The present invention provides a novel thermoplastic composition of matter obtained by plasticizing scraps of leather (as herein defined) under the action of elevated pressure and temperature. The invention further provides a process for the production of said novel composition of matter.

The term "leather" as used herein is meant to refer to both tanned and untanned natural leather, skins or hides of all kinds of animal origin.

One of the objects of the present invention is to make use of leather scraps, comparatively large amounts of which are the necessary by-products of the leather products industry, especially the shoe industry. Such leather scrap is available in various forms, e.g. flat pieces of various shapes, narrow strips, grains and powder. Despite the comparatively high price of natural leather, hardly any significant attempts have hitherto been made to exploit these leather scraps, even less to convert it to industrially useful materials.

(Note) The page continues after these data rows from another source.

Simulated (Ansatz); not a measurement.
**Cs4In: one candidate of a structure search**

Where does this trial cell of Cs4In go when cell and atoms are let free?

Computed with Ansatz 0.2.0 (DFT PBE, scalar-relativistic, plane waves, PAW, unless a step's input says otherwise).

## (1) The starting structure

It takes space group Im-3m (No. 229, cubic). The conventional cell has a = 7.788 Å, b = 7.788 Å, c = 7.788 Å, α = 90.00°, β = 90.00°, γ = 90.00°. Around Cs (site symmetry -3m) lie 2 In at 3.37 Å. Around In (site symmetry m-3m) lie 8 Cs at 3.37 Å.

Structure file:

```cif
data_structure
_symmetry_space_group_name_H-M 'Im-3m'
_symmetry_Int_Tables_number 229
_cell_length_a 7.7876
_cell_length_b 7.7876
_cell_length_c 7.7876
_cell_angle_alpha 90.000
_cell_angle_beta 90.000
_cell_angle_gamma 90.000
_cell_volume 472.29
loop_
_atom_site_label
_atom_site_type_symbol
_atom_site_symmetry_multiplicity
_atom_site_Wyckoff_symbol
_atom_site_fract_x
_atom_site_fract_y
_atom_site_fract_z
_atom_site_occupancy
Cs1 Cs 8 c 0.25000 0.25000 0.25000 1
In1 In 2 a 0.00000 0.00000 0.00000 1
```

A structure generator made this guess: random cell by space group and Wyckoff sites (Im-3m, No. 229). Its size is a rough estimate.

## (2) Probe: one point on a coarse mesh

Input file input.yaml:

It has now been surprisingly found in accordance with the present invention that when leather scrap is subjected to the action of high pressure and moderately elevated temperatures in a closed die for comparatively short periods, there is obtained a novel and useful composition of matter having advantageous physical properties which render it useful in various technical and industrial applications.

The invention thus provides, in one aspect thereof, a novel thermoplastic composition of matter consisting substantially of leather (as herein defined) which has been converted to a solid thermoplastic mass by the action of a pressure from about 200 to about 900 bar at a temperature from about 50.degree. to about 250.degree. C. in a closed die, said composition of matter optionally including additives and/or fillers.

In another aspect, the invention provides a process for producing the above-described novel composition of matter, which comprises subjecting leather (as herein defined), optionally admixed with one or more additives and/or fillers, to the action of a pressure from about 200 to about 900 bar, at a temperature from about 50.degree. to about 250.degree. C. in a closed die for a time of at least about 30 seconds.

DESCRIPTION OF PREFERRED EMBODIMENTS

The scrap leather suitable for use as a starting material in the process of the invention, is preferably particulate and may be in the form of powder, grains, fibres or the like. These are either obtained as such from the leather article industry or may be obtained by comminution of larger pieces. It has been found that the size of the leather scrap particles is not critical and may range from a fine powder to comparatively coarse grains, shreds or fibres and even larger pieces can be used.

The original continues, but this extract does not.